# Probabillity of failures involving exponential distribution

I have come across this problem:

A room is lit by $10$ light bulbs. The lifetime, X, of the light bulbs follows an exponential distribution with mean $\mu$ = $1000$ hours. In a time window of $2000$ hours:

1. what is the expected number of failures?

I did this as: For time window of 2000 hours, and 10 bulbs, expected value= $\frac{1}{1000}$ * $2000$ * $10$ = $20$

1. what is the probability that there will be more than $5$ failures?

The light bulbs are replaced immediately upon failure.

I calculated the probability that a light bulb will not fail (X> $2000$) is:

$\mu$ =$1000$ , $\lambda$ = $\frac{1}{1000}$

P(X>2000) = $e^{-\lambda x}$ = $e^{-2000/1000}$ = 0.13 ( 13% )

and tried to incorporate that in to solving the questions but I think I'm heading the wrong way.
Edit: I also used Cumulative Poisson Probability to find upper/lower limits but I don't know how to apply it to multiple objects. Also I am curious as to how the problem would change if the light bulbs were not being replaced upon failure.
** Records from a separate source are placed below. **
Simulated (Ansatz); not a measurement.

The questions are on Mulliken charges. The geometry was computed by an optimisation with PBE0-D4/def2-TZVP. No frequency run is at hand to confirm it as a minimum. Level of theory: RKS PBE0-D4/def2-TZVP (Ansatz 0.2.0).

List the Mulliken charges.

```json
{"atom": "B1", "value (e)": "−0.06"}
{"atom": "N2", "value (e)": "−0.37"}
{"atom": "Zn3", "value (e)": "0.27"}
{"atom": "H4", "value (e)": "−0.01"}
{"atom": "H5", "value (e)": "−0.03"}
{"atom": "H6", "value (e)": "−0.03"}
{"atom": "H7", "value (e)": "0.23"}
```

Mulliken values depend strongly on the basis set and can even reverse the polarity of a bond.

• You need to use the poisson distribution with parameter $\lambda=2000/\mu$ to answer the more involved questions. – kodlu Nov 17 '15 at 9:06
• So let me see if i get this. I will use P(x; μ) = (e-μ) (μx) / x! whith $\lambda$ instead of $\mu$ and multiply the results by 10 for the number of lught bulbs? – apot Nov 17 '15 at 21:32
• Twice I cleaned up your very very clumsy use of MathJax and both times you undid my edits. – Michael Hardy Nov 18 '15 at 4:39
• Yes I am very sorry for that. I did it while adding some stuff to the question and accidentally erased yours. I am very new to this plus the timing was terrible. Doing my best to learn, thanks for your edits. – apot Nov 18 '15 at 4:42

If there were just one light bulb with an average lifetime of $1000$ hours, then the number of failures in time $t$ would have a Poisson distribution with expected value $t/1000$. With $10$ light bulbs functioning independently of each other, that expected value is simply multiplied by $10$. The reason is that the distribution of the sum of independent Poisson-distributed random variables is Poisson-distributed. I think the question of why that is so has been answered here a number of times.